The abstractions and control plane you’ve built create the foundation. You have well-defined concepts such as components, endpoints, and dependencies. You have a runtime state aggregated and tied to those concepts. You have a connected view of your system. AI agents can definitely leverage this.

AI agents should be able to interact with your platform as first-class participants. This requires exposing platform capabilities through interfaces that agents can use, such as Model Context Protocol (MCP) servers, APIs with clear semantics, user-friendly CLIs, and skills that map to platform operations.

These capabilities of the platform enable agents to create components, trigger builds and deployments, query environment status, and reason about dependencies. They help you and your developers become more productive.

You can also embed agents inside your platform to help your teams’ day-to-day operations. Here are some examples of agents you can develop:

These agents work because they have access to the control plane’s unified view. They see abstractions, runtime state, and observability data in one place, the same connected story developers see in the portal.

The pattern holds. Good abstractions make everything easier, including AI.

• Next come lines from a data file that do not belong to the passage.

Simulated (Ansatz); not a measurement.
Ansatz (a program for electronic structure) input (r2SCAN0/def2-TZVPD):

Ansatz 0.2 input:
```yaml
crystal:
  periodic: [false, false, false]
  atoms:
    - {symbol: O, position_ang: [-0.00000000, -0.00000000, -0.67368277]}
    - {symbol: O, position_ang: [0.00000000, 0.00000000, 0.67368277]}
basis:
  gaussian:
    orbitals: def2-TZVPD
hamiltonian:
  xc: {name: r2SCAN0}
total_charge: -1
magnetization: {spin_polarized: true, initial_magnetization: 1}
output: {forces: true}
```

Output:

OpenChoreo is an open-source developer platform for Kubernetes. It was recently accepted into the CNCF as a sandbox project. OpenChoreo implements the architecture described in this article: developer abstractions backed by a control plane, a Backstage-powered portal, integrated CI/CD and GitOps, and observability wired to your abstractions.

If you’re building this architecture yourself, OpenChoreo is worth studying as a reference, even if you don’t adopt it directly. The project demonstrates how these pieces fit together: how abstractions compile into Kubernetes resources, how runtime state flows back to the portal, and how guardrails are enforced during compilation.

You can use OpenChoreo as a complete platform, or install its Backstage plugins into your existing portal and use just the control plane layer. Either way, the underlying patterns are what matter. The architecture is the idea. OpenChoreo is one way to implement it.

These planes work together but remain separate concerns. You can reason about each independently, evolve them at different rates, and deploy them flexibly: a single cluster with namespace isolation for dev/test, fully separated multi-cluster setups for production, or hybrid topologies that colocate planes like Control and CI for cost efficiency.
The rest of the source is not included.